Everybody’s family looks better from the outside. No matter how well put together a group of people may appear to be, there is some hidden drama, crisis or trauma kept out of plain view. That secret turmoil is reserved only for the family’s most trusted friends and confidants…or sometimes, it is considered too embarrassing, too horrible, to raw to share with anyone not bonded to it by blood. These are our deepest, darkest and heaviest familial burdens. And everybody on the planet carries some. The only difference between them is their weight. This truth is fertile ground for exploring all kinds of horror, and Hereditary does a frightfully good job of doing it, bringing us a harrowing tale of tension, tragedy, madness and malevolence that will change the way one looks at telephone poles, fireplaces, piano wire and treehouses. But more than that, it makes us question what secrets our parents took with them to their graves, and wonder what horrors from which they were trying to protect us…or inflict.
The story begins as miniatures artist Annie Graham eulogizes her mother Ellen, with whom Annie had a tense relationship. She describes her mother as secretive, manipulative, overbearing, and more. With Annie is her family—her husband Steve, and their teenaged son Peter and daughter Charlie. Clearly, Annie carries some heavy memories from her years of conflict with her mother, and attends grief counseling to sort her feelings out. But just a few steps into her grief journey, gruesome tragedy strikes the family, and from that point onward, the tension in the Graham house becomes unbearable. Annie—whose family has a history with mental illness—begins to crack under the immense strain of losing a mother she secretly wished would depart, and the even worse strain that comes when traumatic loss piles upon itself. But more than that: there are subtle and creepy indications that something supernatural is afoot, and Annie is given an opportunity to contact the recently departed from beyond the grave for one last chance at a goodbye. And that is when things begin to take a truly strange turn for the worse as Annie begins to realize that whatever horrors she thinks she has gone through with her impossible mother and her unnerving daughter and her feckless husband and her ungrateful son…they are nothing compared to what is about to befall her. Sometimes the sins of our parents are so great that their children must bear the ultimate price of them. And sometimes, the price takes more than one generation to be repaid. That is, if the debt can be repaid at all.
This movie is not terribly original. Once one gets over the initial shock, scare, rush and revulsion of the story’s various reveals, one might recognize where various elements of this have appeared elsewhere. In fact, one could even suggest that this movie is largely a mash-up of a few other legendary horror movies from the last several decades. But that’s alright, because this movie is all about its flawless creation of a very finely tuned sense of tension on multiple levels. Tension with oneself. Tension over the generations. Tension within the immediate family. Tension with one’s own sanity. Tension with grief. Tension with discovering secrets best left unfound. Tension with realizing that things are so far beyond your ability to control them. There are a few moments of shocking horror to be had here—especially disturbing visuals dropped on the audience with little to no advance warning. But for the most part this story is all about building a slow burn in which we get to appreciate just how fraught Annie really is, just how much help she needs, and just how little support she has. For a story about the bonds of family, we get an awfully deep dive into the horrors of true isolation.

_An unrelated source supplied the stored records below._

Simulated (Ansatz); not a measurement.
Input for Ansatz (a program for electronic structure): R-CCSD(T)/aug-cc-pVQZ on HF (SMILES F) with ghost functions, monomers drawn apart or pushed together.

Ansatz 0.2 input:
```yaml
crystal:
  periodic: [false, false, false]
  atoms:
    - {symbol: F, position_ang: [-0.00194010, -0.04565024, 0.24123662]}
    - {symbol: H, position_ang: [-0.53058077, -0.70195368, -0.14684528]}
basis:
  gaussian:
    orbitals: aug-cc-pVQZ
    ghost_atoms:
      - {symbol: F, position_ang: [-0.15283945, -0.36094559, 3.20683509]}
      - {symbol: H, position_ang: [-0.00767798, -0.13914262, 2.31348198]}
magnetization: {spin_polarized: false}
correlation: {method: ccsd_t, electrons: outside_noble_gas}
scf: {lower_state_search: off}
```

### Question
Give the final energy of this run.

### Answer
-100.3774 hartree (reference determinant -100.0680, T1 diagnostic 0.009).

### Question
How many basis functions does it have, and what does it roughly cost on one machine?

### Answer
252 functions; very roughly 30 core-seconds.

We see that isolation in Annie’s unique journey through her grief and the extremely dense thicket of emotional issues she can’t seem to come to peace with. We see it in her husband Steve, who might be as useful as a screen door on a submarine, but we are made to feel for him as he spins on his own, not knowing how to help any of the people in his orbit would could use his skills as a psychologist. We see it in Charlie’s deep weirdness and connection to her dead grandmother in a way that seems to skip over the line of normalcy and land in some kind of undiscovered country. But she is in there on her own, and she is simultaneously too young to know what she is in for and too wise to be in real peril…right? And when we finally we see it in Peter, we see it brutally: literally figuratively, mentally, emotionally, spiritually. So alone that he is doomed, and because he is doomed, he is forever alone.
There is a lot to unpack in this movie that cannot be discussed without spoiling it; the second half of the story, especially. And because Hereditary is best appreciated when one is not entirely sure of where its destination is, the moment of truth here is in the middle of the movie, after the family has experienced just about as much trauma as it thinks it can take. It gathers for dinner, as it would every other night. Except this night is not ordinary. No night henceforth ever will be, and everyone at the table knows it. And that’s when it happens: Peter claps back at his mother, and Annie unleashes such a vicious torrent of parental rage, unresolved rage at her mother and traumatic rage at a world that no longer seems fair or logical or good. When it is over, we know Annie’s rage is not subsided. She is just too exhausted to yell anymore. And that’s when the real pain begins. That’s when we learn there is always a deeper circle of Hell.